Quito Travel Guide
Introduction to Quito
Although many travelers in South America would beg to differ, it is actually Quito, Ecuador and not La Paz, Bolivia (Sucre is actually the constitutional capital of Bolivia, despite many important governmental functions being located in La Paz) that is the highest capital in the world.
At 9,300 feet, the air here may not be as breathtaking (literally) as its bigger cousin in Bolivia might be, but its old world architecture and the surrounding mountains and volcanoes most certainly are. So take some Advil to ward off that high altitude headache and throw on an alpaca sweater, because you will be spending a great deal of time exploring this deliciously charming city in Ecuador.
Cultural Attractions in Quito
There are many places to see in Quito’s old quarter, but the first place you should check out if you are on a tight schedule is Compania de Jesus.
A Jesuit church that took over 160 years to build, it turned out to be well worth the wait, as its unique architectural features and its gold coated interior has made it a highlight for walking tours in Quito.
A baroque influenced church that drew inspiration from the Moorish style of construction, it is a gem that will dazzle even the most jaded traveler.
Another work of architectural art that you cannot afford to miss while in Quito is none other than the Basilica del Voto Nacional. Famed for its intricate detail work on its exterior facade, It is also famous for being the largest neo-gothic cathedral in the Americas.
While it seems complete to the untrained eye, technically, it is not finished. Work on the structure remains drawn out, as a locally held superstition states that when this masterpiece is finally complete, the world will come to an end.
While entrance to this building is not free, the beauty of an interior makes it paying the modest $3 entrance fee, especially when you consider that it comes with access to the church tower, which is an excellent place to take a panoramic picture of the surrounding old quarter of Quito.
If you’re looking for a good art museum while in the Quito area, you owe it to yourself to pay a visit to La Capilla del Hombre.
An institution dedicated to the life’s work of Ecuadorian painter and sculptor Oswaldo Guayasamin, this modern structure contains variety of artwork that honors the lives of poor and working people from around the nation of Ecuador.

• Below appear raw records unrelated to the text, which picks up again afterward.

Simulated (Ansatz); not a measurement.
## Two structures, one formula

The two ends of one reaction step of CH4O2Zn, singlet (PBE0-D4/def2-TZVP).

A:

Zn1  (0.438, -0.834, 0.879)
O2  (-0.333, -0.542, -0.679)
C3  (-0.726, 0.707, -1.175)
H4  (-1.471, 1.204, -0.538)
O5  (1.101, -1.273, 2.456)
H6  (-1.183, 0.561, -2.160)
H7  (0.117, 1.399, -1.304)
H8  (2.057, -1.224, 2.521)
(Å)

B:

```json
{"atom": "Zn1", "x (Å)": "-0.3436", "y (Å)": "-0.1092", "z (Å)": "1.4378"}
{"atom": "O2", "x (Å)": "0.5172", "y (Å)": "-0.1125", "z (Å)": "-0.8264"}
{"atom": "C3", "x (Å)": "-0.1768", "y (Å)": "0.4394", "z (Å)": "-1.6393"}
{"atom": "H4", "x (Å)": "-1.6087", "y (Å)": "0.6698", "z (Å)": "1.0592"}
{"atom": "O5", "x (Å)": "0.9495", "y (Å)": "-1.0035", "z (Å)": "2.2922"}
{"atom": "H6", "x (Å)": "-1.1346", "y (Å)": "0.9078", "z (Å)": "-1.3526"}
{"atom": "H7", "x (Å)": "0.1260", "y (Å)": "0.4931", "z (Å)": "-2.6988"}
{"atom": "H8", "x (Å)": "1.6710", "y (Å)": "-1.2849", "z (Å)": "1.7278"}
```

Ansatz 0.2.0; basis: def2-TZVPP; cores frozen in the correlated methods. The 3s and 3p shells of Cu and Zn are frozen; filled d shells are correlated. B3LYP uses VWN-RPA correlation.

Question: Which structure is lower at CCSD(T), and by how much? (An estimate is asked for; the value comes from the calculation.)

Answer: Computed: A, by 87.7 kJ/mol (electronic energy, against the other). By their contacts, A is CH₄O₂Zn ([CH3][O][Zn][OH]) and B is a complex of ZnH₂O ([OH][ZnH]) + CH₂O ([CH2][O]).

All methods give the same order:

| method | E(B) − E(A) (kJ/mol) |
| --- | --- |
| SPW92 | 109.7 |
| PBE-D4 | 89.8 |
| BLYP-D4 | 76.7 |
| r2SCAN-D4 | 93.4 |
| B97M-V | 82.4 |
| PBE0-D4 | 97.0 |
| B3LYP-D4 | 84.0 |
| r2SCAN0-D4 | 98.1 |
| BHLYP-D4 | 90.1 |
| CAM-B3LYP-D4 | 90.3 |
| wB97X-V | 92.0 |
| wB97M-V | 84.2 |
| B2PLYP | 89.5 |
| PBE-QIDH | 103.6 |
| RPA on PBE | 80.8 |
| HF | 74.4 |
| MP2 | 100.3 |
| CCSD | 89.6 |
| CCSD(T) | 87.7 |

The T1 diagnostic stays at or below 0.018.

Situated atop a lofty hilltop with excellent views of the city below, both art lovers and photographers will love this stop on their tour of this city.
Other Attractions in Quito
Recognized by UNESCO as having one of the best-preserved old quarters in the Americas, the Old Town of Quito is well worth a full day of exploration and wandering.
With many narrow cobblestone streets, plenty of brightly colored houses, and massive cathedrals (most notably, Basílica del Voto Nacional), surrounding volcanoes and mountains looming above you, it will be a day that you won’t soon forget.
While there are many day trips that you can take from Quito, make sure that you make time to head north of the city to Ciudad Mitad del Mundo. It is at this point roughly where the equator passes through the country, although the placement of the official monument was actually off by about 240 meters when it was estimated many decades ago.
For those that want to legitimately straddle the midpoint of the Earth, there is a smaller and less audacious sign that signifies the official location of the Equator so that you can take that selfie with one foot in the Southern Hemisphere, and the other in the Northern Hemisphere.
Want to test the limits of your lung capacity without leaving Quito city limits? Line up for the tram at Teleferico Quito, which will take you from 9,300 feet to a dizzying 13,400 feet.
While the air up here is quite a bit thinner than it is below in the city, a brief exposure to this altitude is basically harmless, so take your photos, take a deep breath of the fresh cool mountain air, and then head down as soon as you start experiencing headaches.
If you are adequately acclimatized, and have brought adequate food and water, a climb to the summit of the Pichincha Volcano will take you to 15,400 feet, which will be a feat that will impress all your friends and family back home.